Shusharra | |
Alternative name | Tell Shimshara |
---|---|
Location | Iraq |
Region | Sulaymaniyah Governorate |
Coordinates | 36°12′03″N 44°56′18″E / 36.20083°N 44.93833°E |
Type | tell |
Length | 270 m (890 ft) (lower mound) |
Width | 60 m (200 ft) (main mound) |
Height | 19 m (62 ft) (main mound), 6 m (20 ft) (lower mound) |
History | |
Periods | Hassuna, Middle Bronze Age, Islamic |
Site notes | |
Excavation dates | 1957–1959, 2012 |
Archaeologists | J. Eidem, H. Ingholt, J. Læssøe, A. al-Qadir at-Tekrîti |
Condition | periodically flooded by Lake Dukan |
Tell Shemshāra (ancient Shusharra) (also Tell Shimshara) is an archaeological site located along the Little Zab in Sulaymaniyah Governorate, in the Iraqi Kurdistan autonomous administrative division of Iraq. The site was inundated by Lake Dukan until recently.
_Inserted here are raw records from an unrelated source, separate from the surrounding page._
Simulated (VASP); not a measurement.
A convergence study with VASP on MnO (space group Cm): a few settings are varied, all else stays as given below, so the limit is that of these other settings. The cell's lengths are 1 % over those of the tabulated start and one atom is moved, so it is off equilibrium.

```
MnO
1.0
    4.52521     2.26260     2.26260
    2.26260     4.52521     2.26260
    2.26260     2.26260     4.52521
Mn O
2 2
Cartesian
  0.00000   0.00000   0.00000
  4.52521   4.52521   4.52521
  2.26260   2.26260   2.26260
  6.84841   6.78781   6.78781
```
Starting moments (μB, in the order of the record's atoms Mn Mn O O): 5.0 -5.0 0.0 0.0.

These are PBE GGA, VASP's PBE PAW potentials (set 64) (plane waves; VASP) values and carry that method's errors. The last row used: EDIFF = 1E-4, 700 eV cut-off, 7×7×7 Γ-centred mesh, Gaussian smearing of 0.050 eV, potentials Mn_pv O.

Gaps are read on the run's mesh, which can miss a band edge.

The site was occupied, although not continuously, from the Hassuna period (early sixth millennium BCE) until the 14th century CE. A small archive recovered from the Middle Bronze Age layers (early second millennium BCE) revealed that, at least in that period, the site was called Shusharra and was the capital of a small, semi-independent Turukkean polity called māt Utêm or "land of the gatekeeper" ruled by a man called Kuwari acting as governor under a larger Hurrian state.[1]